This Northern overland route of over 1,600 miles, lay for most of the distance through a partially explored region, filled with numerous bands of the hostile Sioux Indians. It was the year of the Sioux Indian massacre in Minnesota. After a continuous journey of upwards of eighteen weeks we reached Grasshopper creek near the head of the Missouri on the 23d day of October, with our supply of provisions nearly exhausted, and with cattle sore-footed and too much worn out to continue the journey. There we camped for the winter in the midst of the wilderness, 400 miles from the nearest settlement or postoffice, from which we were separated by a region of mountainous country, rendered nearly impassable in the winter by deep snows, and beset for the entire distance by hostile Indians. Disheartening as the prospect was, we felt that it would not do to give way to discouragement. A few venturesome prospectors from the west side of the Rocky Mountains had found gold in small quantities on the bars bordering the stream, and a few traders had followed in their wake with a limited supply of the bare necessaries of life, risking the dangers of Indian attack by the way to obtain large profits as a rightful reward for their temerity. Flour was worth 75 cents per pound in greenbacks, and prices of other commodities were in like proportion, and the placer unpromising; and many of the unemployed started out, some on foot, and some bestride their worn-out animals, into the bleak mountain wilderness, in search of gold. With the certainty of death in its most horrid form if they fell into the hands of a band of prowling Blackfeet Indians, and the thought uppermost in their minds that they could scarcely escape freezing, surely the hope which sustained this little band of wanderers lacked none of those grand elements which sustained the early settlers of our country in their days of disaster and suffering. Men who cavil with Providence and attribute to luck or chance or accident the escape from massacre and starvation of a company of destitute men, under circumstances like these, are either wanting in gratitude or have never been overtaken by calamity. My recollection of those gloomy days is all the more vivid because I was among the indigent ones.

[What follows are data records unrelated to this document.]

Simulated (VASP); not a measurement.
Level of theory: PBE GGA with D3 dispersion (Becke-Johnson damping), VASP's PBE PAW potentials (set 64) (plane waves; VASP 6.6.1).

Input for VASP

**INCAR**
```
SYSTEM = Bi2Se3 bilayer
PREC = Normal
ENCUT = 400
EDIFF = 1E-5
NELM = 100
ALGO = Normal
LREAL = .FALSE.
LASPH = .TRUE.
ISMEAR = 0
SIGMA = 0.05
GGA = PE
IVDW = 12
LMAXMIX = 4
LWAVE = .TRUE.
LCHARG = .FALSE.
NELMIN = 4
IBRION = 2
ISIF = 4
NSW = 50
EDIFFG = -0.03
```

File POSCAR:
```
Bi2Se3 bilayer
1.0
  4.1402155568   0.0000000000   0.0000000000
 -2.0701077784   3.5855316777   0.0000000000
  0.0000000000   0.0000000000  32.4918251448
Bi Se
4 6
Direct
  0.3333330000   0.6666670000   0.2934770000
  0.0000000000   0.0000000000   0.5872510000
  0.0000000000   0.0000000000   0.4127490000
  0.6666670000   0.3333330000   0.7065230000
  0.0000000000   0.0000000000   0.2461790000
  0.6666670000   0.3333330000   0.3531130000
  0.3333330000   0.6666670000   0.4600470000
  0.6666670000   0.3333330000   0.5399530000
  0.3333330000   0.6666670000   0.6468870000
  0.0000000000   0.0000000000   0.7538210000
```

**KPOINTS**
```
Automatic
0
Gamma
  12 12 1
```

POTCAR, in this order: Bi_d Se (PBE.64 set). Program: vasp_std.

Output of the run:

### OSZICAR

This region was then the rendezvous of the Bannack Indians, and we named the settlement “Bannack,” not the Scotch name “Bannock,” now often given to it.
Montana was organized as a territory on the 26th day of May, 1864, and I continued to reside in that territory until the year 1876, being engaged chiefly in official business of a character which made it necessary, from time to time, for me to visit all portions of the territory. It is a beautiful country. Nature displays her wonders there upon the most magnificent scale. Lofty ranges of mountains, broad and fertile valleys, streams broken into torrents are the scenery of every-day life. These are rendered enjoyable by clear skies, pure atmosphere and invigorating climate.